This year, dozens of nominees  – including Busby Marou, Cub Sport, DZ Deathrays, WAAX, The Jungle Giants, Miiesha, DVNA, Mau Power, Greta Stanely, Osaka Punch and Milton Man Gogh – will be vying for awards in 16 categories that have been voted on by more than 100 Australian and international industry figures.

Winners for the public-voted categories of Best Album, Best Metro Venue, Best Regional Venue and Festival of the Year will also be announced at the awards, along with the winner of this year’s Billy Thorpe Scholarship.

Dominic Miller will MC this year’s awards, with Jeremy Neale, Patience Hodgson and Mel Buttle co-hosting. The night will include performances from Busby Marou, Cub Sport, Jaguar Jonze, Nat Dunn and Order Sixty-Six, with presenters including members of Violent Soho, Regurgitator, Waax and former Powderfinger members Bernard Fanning, Ian Haug and John Collins.

Collins, who is also Fortitude Music Hall’s venue director, said he was excited to be involved in this year’s QMAs.

“We feel that the QMAs have found their natural home at the Fortitude Music Hall and together we will continue to deliver a world-class event celebrating Queensland’s rich music scene,” he said.

Folk-pop duo Busby Marou lead this year’s nominations, with nods in the Blues/Roots, Pop, Regional and Indigenous categories, and guitarist and singer Jeremy Marou, who has admitted feeling out of place at awards nights, said he was looking forward to the QMAs because of their comparatively laid-back atmosphere.

“I still live in Rocky, and I’m not afraid to say it – I struggle to fit in down at those ARIA Awards … sometimes it can feel a little bit pretentious,” he told InQueensland.

“I know it’s sometimes maybe us judging a book by its cover but there’ll be none of that going on at the Queensland Music Awards, I can tell you that much.”

The nominations cap of a big year for Marou and his bandmate Thomas Busby, who have been touring relentlessly since the release of their album The Great Divide, which debuted in the ARIA top five when it was released in September.

“A lot of bands say they don’t do it for the awards, and the modest thing to say is ‘we certainly don’t do it for the awards’ but at the end of the day, you know what?  You whinge when you don’t get nominated, so maybe we do do it for the awards,” Marou laughed.

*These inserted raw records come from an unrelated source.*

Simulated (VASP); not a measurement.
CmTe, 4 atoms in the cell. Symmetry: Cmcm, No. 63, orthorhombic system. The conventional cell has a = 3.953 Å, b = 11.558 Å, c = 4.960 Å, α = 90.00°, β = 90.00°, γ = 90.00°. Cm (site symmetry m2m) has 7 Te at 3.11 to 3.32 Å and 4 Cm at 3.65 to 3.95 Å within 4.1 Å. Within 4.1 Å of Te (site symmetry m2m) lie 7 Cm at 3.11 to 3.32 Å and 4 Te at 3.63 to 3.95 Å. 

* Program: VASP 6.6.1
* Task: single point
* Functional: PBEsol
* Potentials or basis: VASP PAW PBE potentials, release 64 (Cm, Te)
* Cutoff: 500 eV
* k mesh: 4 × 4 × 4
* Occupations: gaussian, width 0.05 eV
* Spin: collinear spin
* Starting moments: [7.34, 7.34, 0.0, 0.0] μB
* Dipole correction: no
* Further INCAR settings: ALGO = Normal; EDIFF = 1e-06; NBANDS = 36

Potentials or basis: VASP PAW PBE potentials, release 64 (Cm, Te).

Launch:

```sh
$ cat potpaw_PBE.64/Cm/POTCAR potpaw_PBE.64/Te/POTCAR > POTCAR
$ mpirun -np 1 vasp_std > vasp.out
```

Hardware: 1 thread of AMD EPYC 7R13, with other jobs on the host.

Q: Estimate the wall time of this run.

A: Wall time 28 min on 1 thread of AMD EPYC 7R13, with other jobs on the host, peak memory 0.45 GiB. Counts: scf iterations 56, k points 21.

“We work really hard and we know that a lot of bands do, it’s certainly not just us.  There are probably bands out there that work twice as hard as us and they aren’t nominated, and for many years we sat back and weren’t nominated.”

The recognition of receiving a nomination has been equally gratifying for Brisbane singer-songwriter Emma Bosworth, who has been named as a finalist in the Blues/Roots category for her song ‘Low Road’.

Brisbane singer-songwriter Emma Bosworth is nominated in the Blues/Roots category of the QMAs for her song ‘Low Road’.

“It’s amazing because I work really hard in all aspects of my life, with my family and with my work and my music and it is difficult to juggle all those things sometimes,” she said.

“Often when it’s been a full-on week and you might be practising late at night and you’re up all night with a baby and then you’ve got to go to work, there are times I think I must be crazy to continue to try to do these things.

“When something like [being nominated] happens it makes you realise it’s actually worth it, I’m being acknowledged for my work as a songwriter and it’s really special.”

Multiple ARIA award-winning Gold Coast singer-songwriter Amy Shark has previously credited her 2016 QMA win for her song ‘Golden Fleece’ with giving her the motivation to continue pursuing a career in music.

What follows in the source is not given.